Writes Robert Lukcy in IEEE Spectrum:
Engineering today feels like that window seat on the airplane. Those can’t be real transistors and wires down there, can they? Watching the simulations on my computer monitor is like watching the movie on the airplane – an unreality wrapped in another unreality. I feel that I have lost touch with Edison’s world of electricity – a world of black Bakelite meters, whirring motors, acrid chemical smells, and heated conductors. I miss Heathkits and the smell of molten solder and burning insulation – the sensual aspects of engineering that have been replaced for many of us by the antiseptic, ubiquitous, and impersonal CRTs.
I have a deeper worry that math itself is slipping away into the wispy clouds of software that surround us. I walk down the aisles of laboratories, and I see engineers staring vacantly into monitors, their desks piled high with anachronistic paper detritus. Is anyone doing math by hand any longer, I wonder? Do they miss the cerebral nourishment of solving equations? Perhaps math in the future will be the exclusive province of a cult of priests that embeds its capability in shrink-wrapped, encrypted software.
I can’t believe that 20 years from now engineers will still stare into displays, run CAD tools, and archive their results in PowerPoint. But what will they do? My deepest fear is that the reality gap becomes so great that the best-selling software will be called Engineer-in-a-Box.

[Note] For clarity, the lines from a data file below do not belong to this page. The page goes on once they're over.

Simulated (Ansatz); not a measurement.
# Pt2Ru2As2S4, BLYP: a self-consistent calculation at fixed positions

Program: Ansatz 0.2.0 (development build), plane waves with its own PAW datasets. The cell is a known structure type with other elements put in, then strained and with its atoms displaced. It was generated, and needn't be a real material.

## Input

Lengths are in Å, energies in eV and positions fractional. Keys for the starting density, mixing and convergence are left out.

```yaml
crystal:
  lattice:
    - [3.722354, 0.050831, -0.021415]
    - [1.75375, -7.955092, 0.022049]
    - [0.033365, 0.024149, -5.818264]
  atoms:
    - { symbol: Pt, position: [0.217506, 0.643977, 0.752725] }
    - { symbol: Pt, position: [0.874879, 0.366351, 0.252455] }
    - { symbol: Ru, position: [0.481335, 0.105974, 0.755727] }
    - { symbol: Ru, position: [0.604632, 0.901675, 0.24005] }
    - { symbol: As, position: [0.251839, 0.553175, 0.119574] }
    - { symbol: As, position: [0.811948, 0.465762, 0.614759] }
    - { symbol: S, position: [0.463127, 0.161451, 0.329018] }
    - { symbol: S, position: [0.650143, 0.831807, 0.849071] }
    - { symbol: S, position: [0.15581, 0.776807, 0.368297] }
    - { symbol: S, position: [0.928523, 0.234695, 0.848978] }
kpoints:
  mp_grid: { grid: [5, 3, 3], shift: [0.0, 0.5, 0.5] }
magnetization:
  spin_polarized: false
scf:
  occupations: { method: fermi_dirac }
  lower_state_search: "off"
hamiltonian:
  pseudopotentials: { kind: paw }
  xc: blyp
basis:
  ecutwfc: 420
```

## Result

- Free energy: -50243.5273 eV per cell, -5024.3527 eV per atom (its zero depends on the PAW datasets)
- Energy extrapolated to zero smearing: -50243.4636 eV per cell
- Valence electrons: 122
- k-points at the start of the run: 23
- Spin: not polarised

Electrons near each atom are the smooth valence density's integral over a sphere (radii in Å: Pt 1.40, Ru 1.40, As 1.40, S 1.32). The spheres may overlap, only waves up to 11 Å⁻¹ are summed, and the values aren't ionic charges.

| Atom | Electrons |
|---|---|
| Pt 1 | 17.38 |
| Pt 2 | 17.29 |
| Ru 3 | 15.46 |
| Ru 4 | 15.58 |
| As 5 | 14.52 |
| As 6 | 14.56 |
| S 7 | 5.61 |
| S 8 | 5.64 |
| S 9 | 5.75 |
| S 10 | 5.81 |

Perhaps the best thing I learnt in my engineering is the ability to think differently – there are multiple ways to approach the same problem. If one does not work, then try another. Engineering instills in one discipline and logical thinking laced with a practicality, because at the end of the day one has to solve real-world problems.
I may not remember much of what I learnt within the classroom during by BTech and MS days, but I do know that I would not have been what I am had it not been for my learnings in the schools of Electrical Engineering at IIT and Columbia.